Another Take
I'm beginning to think that it's not that the populace is devoid of voices, but that there are so many sources for news and information that most people suffer from information overload.
The advent of 24-hour news channels, the Internet, 24-hour news/talk radio, and blogs of every political stripe make it difficult to avoid the "big news story of the day", coming at you from multiple angles. Has anyone been able to avoid the results of the Iowa caucuses today? Is it remotely possible that you would have problems determining the positions of any of the candidates running for president?
The problem I see with media is that many reporters know that the facts are out there, and that everybody has access to them at the same time that the reporter does. In order to avoid being redundant, reporters now are after the "gotcha" story - the mis-statement, the misbehavior, the deviation from the party line or societal "norm". It doesn't even need to be current. People are dredging up - or being fed - statements from 20 years ago and reporting them as "news". Would you like to be taken to task today for every opinion that you held 20 years ago?
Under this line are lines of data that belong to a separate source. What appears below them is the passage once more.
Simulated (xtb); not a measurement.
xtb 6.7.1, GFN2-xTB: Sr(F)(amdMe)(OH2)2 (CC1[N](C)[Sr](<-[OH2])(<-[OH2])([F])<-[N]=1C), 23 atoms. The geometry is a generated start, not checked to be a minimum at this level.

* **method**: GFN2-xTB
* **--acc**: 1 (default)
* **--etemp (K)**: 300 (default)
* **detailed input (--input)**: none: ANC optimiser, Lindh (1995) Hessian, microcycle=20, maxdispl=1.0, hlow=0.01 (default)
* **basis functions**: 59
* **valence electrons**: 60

Nightly network newscasts are rarely a summary of the day's news. They're a traffic snarl of angular approaches to today's news. A big story gets a couple of lines. Then, the story becomes an intersection where multiple reporters and pundits collide as they come at the story from different - usually opposing - angles. The result is not an exposition of facts, it's a plethora of opinions, and viewers generally pick the one that reinforces their own point of view.
Everyone has their point of view confirmed by a reporter, pundit, or politician, which means that there's no reason to question or modify our own point of view, or look at other points of view as being reasonable. Opinions may be based too often on who presents them, and how much we like the source, as opposed to the actual facts of the story. News departments consider that "telling both sides of the story". I see it as "confirming both sides stories". I think that it may be the primary source of the divisiveness that we see throughout society, not just in the halls of our political institutions.
I'm ready for a return to the Joe Friday principle: "The facts, ma'am. Just the facts." Perhaps, if we can agree on what is factual, we can more precisely evaluate the opinions on how to proceed based on those facts.